City off to the bar (association) |

City off to the bar (association)

ASPEN – Aspen’s elected leaders reflected Tuesday on a heated political debate it had with two members of the city’s election commission, who were ultimately shot down Monday on their monetary request for an outside attorney to determine what their authority is.

Instead of hiring an independent counsel, all five Aspen City Council members agreed to send the matter to the Colorado Bar Association Ethics Committee.

The committee will be asked to determine the commission’s authority and jurisdiction, as well as give an opinion on whether the city attorney’s office has a conflict of interest in advising the citizen board, as two of its members, Elizabeth Milias and Chris Bryan, suggest.

They argue the city attorney’s office is conflicted in giving an opinion since it gives advice to the council and the commission’s position may go against the city’s in the future. They also argue that the attorney’s office helped form procedures and methodologies in Aspen’s first Instant Runoff Voting (IRV) election, and therefore has a conflict of interest in advising a public body that is charged with overseeing Aspen’s municipal elections.

But the council disagrees with that position, and the election commission is like all other advisory boards, which City Attorney John Worcester provides advice to.

Worcester stated in a memo to council that under the city charter, the city attorney is the legal representative of the city, and represents the public organization, which includes the election commission.

Worcester said Tuesday that although he is confident in his position, he has no problem getting a second opinion.

Councilman Torre on Tuesday recanted his stated position made Monday night that the issue be brought before the state bar. After further consideration, he said he saw no conflict with the city attorney advising the election commission.

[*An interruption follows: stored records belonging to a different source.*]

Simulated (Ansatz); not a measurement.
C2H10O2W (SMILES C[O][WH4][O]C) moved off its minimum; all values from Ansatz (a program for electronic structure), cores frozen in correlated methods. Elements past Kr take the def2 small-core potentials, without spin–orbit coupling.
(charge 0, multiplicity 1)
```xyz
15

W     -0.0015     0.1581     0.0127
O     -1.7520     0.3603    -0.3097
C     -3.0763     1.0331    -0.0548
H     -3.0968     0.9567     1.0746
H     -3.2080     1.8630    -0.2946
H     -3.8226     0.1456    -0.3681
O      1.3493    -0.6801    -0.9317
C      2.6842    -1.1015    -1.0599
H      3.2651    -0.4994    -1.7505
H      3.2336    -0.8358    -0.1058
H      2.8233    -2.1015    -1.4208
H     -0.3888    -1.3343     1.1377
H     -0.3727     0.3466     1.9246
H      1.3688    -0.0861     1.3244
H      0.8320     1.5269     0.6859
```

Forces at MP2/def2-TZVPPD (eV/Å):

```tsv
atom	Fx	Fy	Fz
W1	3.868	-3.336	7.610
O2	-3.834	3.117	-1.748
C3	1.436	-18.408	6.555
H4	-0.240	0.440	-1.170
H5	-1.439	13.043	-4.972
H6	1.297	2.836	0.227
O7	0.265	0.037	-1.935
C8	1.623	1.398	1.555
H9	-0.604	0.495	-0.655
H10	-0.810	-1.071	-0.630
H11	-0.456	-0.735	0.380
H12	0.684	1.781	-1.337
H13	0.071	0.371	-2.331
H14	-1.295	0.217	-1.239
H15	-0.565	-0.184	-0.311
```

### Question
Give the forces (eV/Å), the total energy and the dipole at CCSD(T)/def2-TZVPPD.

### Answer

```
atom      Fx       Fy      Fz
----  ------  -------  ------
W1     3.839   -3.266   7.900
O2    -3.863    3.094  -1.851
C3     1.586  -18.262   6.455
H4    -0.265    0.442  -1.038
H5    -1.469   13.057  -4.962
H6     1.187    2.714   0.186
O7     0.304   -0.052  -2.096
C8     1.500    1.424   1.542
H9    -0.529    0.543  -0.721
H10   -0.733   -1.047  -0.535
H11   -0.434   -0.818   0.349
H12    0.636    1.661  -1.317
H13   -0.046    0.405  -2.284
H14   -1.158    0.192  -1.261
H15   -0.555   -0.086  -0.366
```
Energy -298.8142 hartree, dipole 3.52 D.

The tone between the council, Milias and Bryan on Monday night was at times heated, political and accusatory over the integrity of the May election, in which Torre, Mayor Mick Ireland and Councilman Derek Johnson were elected.

Torre recognized that because of that tone, and the impression that there may have wrongdoing, it muddied the conflict of interest issue and made it confusing.

Ireland said Tuesday that he took umbrage to the two commission members’ presumption that they wouldn’t agree with Worcester’s advice if they asked him what their authority is, as well as their presumption that there was wrongdoing in the election.

Ireland said the complaints that are “flooding” Bryan’s e-mail box over the election, as Bryan described Monday night, are frivolous and an attempt to discredit the election and the city government.

The commission must deal with several issues relating to May’s election, including:

• A citizen complaint filed on Aug. 30 by Aspen resident Millard Zimet claiming that his voting rights were violated in the May election because he was deprived his right under Colorado law to have a secret ballot in the IRV election. Zimet says his ballot can be identified.

• Former mayoral candidate Marilyn Marks’ pending Colorado Open Record Act request for a portion of the ballot images cast by Aspen voters so they can be checked against how the scanning machines interpreted them as part of an independent review to be conducted by an outside group.

• A pending independent review of the election and the IRV method by Eagle County resident Harvie Branscomb.

• Security, voting procedures, voting privacy and stewardship of the precinct 5a ballot box. Marks’ poll watcher, Jim Perry, on election night formally challenged the absentee ballots by the 800 or so people who walked into the City Clerk’s Office between April 20 and May 1 to cast their votes. Perry claims they were not properly handled according to state statute.

• The commission’s main role up until now was to oversee election night results and the IRV procedures. Because it is charged with oversight of Aspen’s municipal elections, it will likely examine in the future the IRV process and procedures, and ways to improve upon them.

City Clerk Kathryn Koch, who helped create Aspen’s IRV election method, also serves on the commission but has not voiced the same opinions that Milias or Bryan have expressed.

Ireland said at some point the political game engaged by a few individuals must end.

“There is a time to say it’s over, let’s move on,” he said, adding Marks’ request for ballot images is another way of asking to do a recount.

Marks’ position is that she wants the ballot images that can’t be identified or traced back to an individual so they can be used as part of Branscomb’s review, which would ultimately lead to election reforms and improving the system.

Councilman Dwayne Romero said Tuesday that the best way to handle the issues surrounding the May election and the IRV system is to move away from believing the individuals involved are sinister in their motivations. Instead, the approach should be to deal with the issues in a positive manner and get away from the politics surrounding them, he added.

“Some of this is good intent and process improvement,” Romero said.

Still, Ireland said he won’t tolerate the “political football” being tossed around, or the “misbehavior” shown by Milias and Bryan in making accusatory remarks and interrupting the mayor during a formal meeting.

“What was done last night was wrong but I’m willing to let go,” he said.